The Problem with Manual Firewall Management

If you've been managing NSX Distributed Firewall policies through the GUI, you know the pain. Tracking who changed what, keeping policies consistent across environments, and managing multiple tenants quickly becomes a mess. I've been there - clicking through the NSX Manager interface, copy-pasting rules between environments, and hoping nothing breaks in production.

There had to be a better way, so I built a framework to handle this properly.

Enter NSX-DFW-Framework

I recently published NSX-DFW-Framework - a Terraform-based approach to managing NSX firewall policies as code. The core idea is simple: your security policies should live in YAML files that get version controlled, reviewed, and deployed like any other infrastructure code.

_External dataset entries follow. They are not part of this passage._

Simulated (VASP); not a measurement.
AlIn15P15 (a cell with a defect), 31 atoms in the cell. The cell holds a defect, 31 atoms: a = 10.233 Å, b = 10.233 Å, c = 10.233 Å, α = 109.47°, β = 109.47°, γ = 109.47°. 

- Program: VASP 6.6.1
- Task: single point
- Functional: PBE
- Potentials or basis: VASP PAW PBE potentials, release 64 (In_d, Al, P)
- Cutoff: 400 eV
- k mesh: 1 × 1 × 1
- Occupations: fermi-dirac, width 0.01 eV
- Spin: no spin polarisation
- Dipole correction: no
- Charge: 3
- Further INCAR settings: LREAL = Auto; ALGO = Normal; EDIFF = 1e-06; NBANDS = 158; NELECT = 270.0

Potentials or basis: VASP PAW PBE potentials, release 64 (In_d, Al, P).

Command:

No more mystery about when a rule was added or who approved it. Your Git history becomes your audit trail.

How It Actually Works

The framework uses a tenant-centric model. Each tenant gets two YAML files:

inventory.yaml - This is where you define your infrastructure:

  • VMs and their roles (web servers, databases, etc.)
  • Consumer and provider groups (which apps need to talk to what)
  • IP groups for external systems
  • Custom services if you need protocols beyond the standard ports

authorized-flows.yaml - This defines your actual security policies:

  • Which consumers can access which providers
  • What protocols and ports are allowed
  • Emergency access rules for break-glass scenarios

The framework handles the hard parts - maintaining rule order in NSX, creating hierarchical tags, and processing policies in the right sequence.

Policy Ordering That Makes Sense

Here's something that trips people up with NSX - rule order matters. A lot. The framework handles this with three policy levels:

  1. Emergency policies (Sequence 1) - Your break-glass rules go here
  2. Environment policies (Sequence 2) - Cross-environment traffic controls
  3. Application policies (Sequence 3+) - Processed in exactly the order you define them in YAML

When you reorder rules in your YAML file, the framework updates NSX accordingly without destroying and recreating policies. This was surprisingly tricky to get right with the Terraform provider.

Real-World Example

The repository includes a reference tenant (wld01) that shows a typical setup:

  • Three-tier web application (web, app, database tiers)
  • Active Directory infrastructure
  • Monitoring systems that need broad access
  • Development environment with different security requirements

You can copy this structure and adapt it to your environment. The naming conventions are documented, but the basic pattern is straightforward - organize by tenant, environment, application, and component.

Getting Started

If you want to try this out:

git clone https://github.com/vkernel/NSX-DFW-Framework.git
cd NSX-DFW-Framework
cp terraform.tfvars.example terraform.tfvars

Edit terraform.tfvars with your NSX Manager details, then:

terraform init
terraform plan  # Always review what will change
terraform apply

Start with the reference tenant to understand how everything fits together, then create your own tenant files.

Things to Know

A few gotchas I ran into while building this:

VM Names Must Match The VM names in your YAML files need to match exactly what's in NSX inventory. If NSX sees "web-server-01" and your YAML says "web-server-1", it won't work.

Emergency Policies and NSX Projects Emergency policies don't function properly within NSX Projects due to platform limitations. If you're using Projects for additional isolation, you'll need to handle emergency access differently.

ALG Services The Terraform provider has issues with ALG services, so they get rendered as regular TCP services. Not ideal, but it works for most cases.

Why This Approach

You might wonder why not use NSX-T Policy API directly or some other tool. I tried those approaches. Terraform gave the best balance of:

  • State management (knowing what's currently deployed)
  • Change planning (seeing what will change before applying)
  • Provider ecosystem (easy to integrate with other infrastructure)
  • Team familiarity (most infrastructure teams already know Terraform)

The framework is opinionated about structure because that's what makes it maintainable. You can customize the YAML schema if needed, but the default patterns work well for multi-tenant environments.

What's Next

This is the first public release. I'm using it in production, but there's room for improvement:

  • Better validation of YAML before Terraform runs
  • Support for more complex context profiles
  • Enhanced CI/CD examples
  • Performance optimizations for large rule sets

If you're managing NSX security at scale, give it a try. The repository includes detailed documentation, troubleshooting guides, and the full reference implementation.

And if you find bugs or have suggestions, open an issue on GitHub.